0

Is there a way to update a website that copied for offline viewing in terminal? I downloaded everquest.allakhazam.com and was just curious because it is updated regularly. I don't want to have to go through the whole download process multiple times, because it takes a while.

Also I am very inexperienced with linux of any sort, and am not super experienced in terminal. So please be gentle. XD

Thanks in advance!

3 Answers3

2

wget -N http://www.yoururl.com/ where www.yoururl.com is the url you want to revisit should do the trick nicely. The -N switch will ask the server for the last-modified date. If the local file is newer, the remote file will not be re-fetched. However, if the remote file is more recent, wget will proceed fetching it normally. Note that you'll want to launch wget in the same directory you launched it originally.

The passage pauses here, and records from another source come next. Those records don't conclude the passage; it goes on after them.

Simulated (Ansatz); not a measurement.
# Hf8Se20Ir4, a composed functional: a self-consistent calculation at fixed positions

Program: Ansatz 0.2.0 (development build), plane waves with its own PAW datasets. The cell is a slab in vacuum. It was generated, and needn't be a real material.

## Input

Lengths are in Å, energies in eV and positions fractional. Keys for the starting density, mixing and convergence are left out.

A note on limitations quoted from man wget:

 If a file is downloaded more than once in the same directory,
           Wget's behavior depends on a few options, including -nc.  In
           certain cases, the local file will be clobbered, or overwritten,
           upon repeated download.  In other cases it will be preserved.

           When running Wget without -N, -nc, -r, or -p, downloading the same
           file in the same directory will result in the original copy of file
           being preserved and the second copy being named file.1.  If that
           file is downloaded yet again, the third copy will be named file.2,
           and so on.  (This is also the behavior with -nd, even if -r or -p
           are in effect.)  When -nc is specified, this behavior is
           suppressed, and Wget will refuse to download newer copies of file.
       Therefore, ""no-clobber"" is actually a misnomer in this
       mode---it's not clobbering that's prevented (as the numeric
       suffixes were already preventing clobbering), but rather the
       multiple version saving that's prevented.

Depending on your situation you may also need the -r (recursive) and -l (level depth) switches. For more information on the many switches and options available, see man wget

If wget doesn't work for you:

An alternative mentioned here to wget is httrack which is also capable of mirroring a website as well as updating it.

httrack is available by first enabling the Universe repository and then installing either via the software center or from the command line with the command sudo apt-get update && sudo apt-get install httrack

Sources wget:

https://superuser.com/questions/283481/how-do-i-properly-set-wget-to-download-only-new-files

man wget

http://www.editcorp.com/Personal/Lars_Appel/wget/wget_5.html

Source httrack:

http://www.linuxcertif.com/man/1/httrack/

Elder Geek
  • 36,023
  • 25
  • 98
  • 183
0

From here I got to use wget -N site.com. How ever it sounds like you need to download the website with wget -S site.com to check the last modification date. Then -N checks to see when the last modifaction date was and if it is more recent than the 'old' version, it updates the file.

Peyto
  • 478
0

wget does support this using the --timestamping option (aka -N). It will set the modification time of the downloaded file(s) to Last-Modified HTTP header.

When you try to download the file(s) again, it will send an If-Not-Modified-Since header, to which the server might respond with 304 Not Modified.

If you try this with http://www.jasny.net, you see

$ wget --timestamping http://www.jasny.net
--2017-04-06 22:56:37--  http://www.jasny.net/
Resolving www.jasny.net (www.jasny.net)... 151.101.36.133
Connecting to www.jasny.net (www.jasny.net)|151.101.36.133|:80... connected.
HTTP request sent, awaiting response... 200 OK
Length: 18433 (18K) [text/html]
Saving to: ‘index.html’

index.html

2017-04-06 22:56:37 (1,15 MB/s) - ‘index.html’ saved [18433/18433]

Than the second time

$ wget --timestamping http://www.jasny.net
--2017-04-06 22:56:38--  http://www.jasny.net/
Resolving www.jasny.net (www.jasny.net)... 151.101.36.133
Connecting to www.jasny.net (www.jasny.net)|151.101.36.133|:80... connected.
HTTP request sent, awaiting response... 304 Not Modified
File ‘index.html’ not modified on server. Omitting download.

Unfortunately, everquest.allakhazam.com doesn't send a Last-Modified header. So using --timestamping won't work. Also the server doesn't respond to the If-Not-Modified-Since header.

Without the server supporting this, there is no other option than to download the whole website each time.